Archive for April, 2023

ODI in the hybrid database world – Oracle ADW – OCI/CLI + DBMS_CLOUD

Posted in Autonomous Database, Cloud, ODI with tags , , on April 14, 2023 by Rodrigo Radtke de Souza

Written on April 14, 2023 by Rodrigo Radtke de Souza

Hi! In all the previous posts about ODI in the hybrid database world, I always showed two versions of data loads for each technology, one being JDBC and another with text files. In the case of Oracle ADW, I posted just the JDBC example. So, let me correct that today. Let’s see how you can also use text files to load data into Oracle ADW tables.

The process is very similar to what we have been doing for some time now. We will duplicate “IKM SQL to File Append” and add some extra steps in the end of it to push the file to the cloud and load the target table. In the ADW case, we will need a couple of things to make it work:

  • An Oracle Bucket, which is a container for storing objects in a compartment within an Object Storage namespace in the Oracle cloud. More information about it here.
  • Install OCI CLI, which ODI will call to push the file to the Oracle Bucket. The steps on how to install it can be found here.

Those two you will need to create and install before proceeding. There is a third component needed, but this one already exists in the Oracle ADW: DBMS_CLOUD package. You may read about it here.

This package will be used to push the data from Oracle Bucket to Oracle ADW table. There is a configuration that you may need to do regarding DBMS_CLOUD credentials, but I’ll talk about it later.
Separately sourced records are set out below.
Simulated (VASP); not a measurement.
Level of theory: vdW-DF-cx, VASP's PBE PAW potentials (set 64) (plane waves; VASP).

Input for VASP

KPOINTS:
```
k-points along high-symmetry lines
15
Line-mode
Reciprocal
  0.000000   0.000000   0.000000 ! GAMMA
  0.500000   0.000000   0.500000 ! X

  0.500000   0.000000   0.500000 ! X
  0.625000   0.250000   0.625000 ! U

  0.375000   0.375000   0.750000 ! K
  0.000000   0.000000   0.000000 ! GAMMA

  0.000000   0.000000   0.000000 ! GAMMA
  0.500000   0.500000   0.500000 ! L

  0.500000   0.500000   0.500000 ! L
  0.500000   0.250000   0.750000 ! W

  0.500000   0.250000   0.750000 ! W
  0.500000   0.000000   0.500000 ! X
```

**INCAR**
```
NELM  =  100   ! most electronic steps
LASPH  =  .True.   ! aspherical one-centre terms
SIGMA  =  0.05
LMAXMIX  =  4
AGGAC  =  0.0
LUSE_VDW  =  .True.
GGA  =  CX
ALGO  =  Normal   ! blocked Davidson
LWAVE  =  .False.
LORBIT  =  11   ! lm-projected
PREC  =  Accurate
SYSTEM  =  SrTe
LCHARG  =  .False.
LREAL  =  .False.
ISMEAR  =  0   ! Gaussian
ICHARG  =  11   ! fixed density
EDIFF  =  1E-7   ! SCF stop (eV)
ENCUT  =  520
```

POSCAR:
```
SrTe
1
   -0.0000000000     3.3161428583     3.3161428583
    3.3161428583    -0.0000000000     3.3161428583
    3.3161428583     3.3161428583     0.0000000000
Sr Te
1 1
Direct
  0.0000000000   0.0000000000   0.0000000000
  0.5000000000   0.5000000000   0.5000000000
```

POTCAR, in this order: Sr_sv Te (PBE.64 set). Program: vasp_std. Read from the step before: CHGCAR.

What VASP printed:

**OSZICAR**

This is what the final IKM will look like:

First five steps are from the original KM. The last three are brand new. Let’s take a look first on GZIP:

Here we are just zipping the text file before sending it to the cloud. Just notice that Oracle accepts other kinds of compression, so you may change it if you want to. I used GZIP because it seems to be a standard that works with all Public cloud vendors out there.

Next one is OCI PUT:

Very straight forward step that gets the GZIP file and uses OCI CLI to PUT the file in an Oracle Bucket that belongs to an Oracle NameSpace. You may refer to OCI PUT documentation here.

Last one is dbms_cloud copy_data step:

COPY_DATA may have other options. A full list can be found here.

All options are self explanatory. In this case we are loading a text file with columns separated by pipes (“|”). One option that you need to notice is file_uri_list. It indicates the text file URL that resides in your Oracle bucket. It may look like this:

https://swiftobjectstorage.region.oraclecloud.com/v1/namespace-string/bucket/filename

or like this:

https://objectstorage.region.oraclecloud.com/n/namespace-string/b/bucket/o/filename

To make things simpler in this example, I set the bucket as public, so I could access it without credentials. However, in a production environment, that won’t be the case and you will need to create a credential using DBMS_CLOUD.create_credential. You will run this command only once in your Oracle ADW instance:

begin
  DBMS_CLOUD.create_credential (
	credential_name => 'OBJ_STORE_CRED',
	username => 'XXXXX',
	password => 'YYYYY'
  ) ;
end;

You can read more about how to create the credential here. After you create the credential, you will use it in the COPY_DATA command as a parameter (credential_name).

When we run the mapping, we get something like this:

Very similar to the other posts, we are generating a text file, GZIPing it, calling OCI CLI to send the file to the cloud and then calling DBMS_CLOOUD.COPY_DATA procedure to load the data from the Oracle bucket to our target table.

I hope you liked it! See you next time!

Advertisement

Snowflake loader using ODI

Posted in ODI, Snowflake with tags , on April 13, 2023 by Rodrigo Radtke de Souza

Written on April 13, 2023 by Rodrigo Radtke de Souza

Hi all. Today’s post will talk about how to create a simple, but powerful Snowflake loader using ODI. Actually, you may use it with any technology that you want, but I ended up creating this one for Snowflake because I needed to load several Oracle tables to Snowflake in a fast and dynamic manner.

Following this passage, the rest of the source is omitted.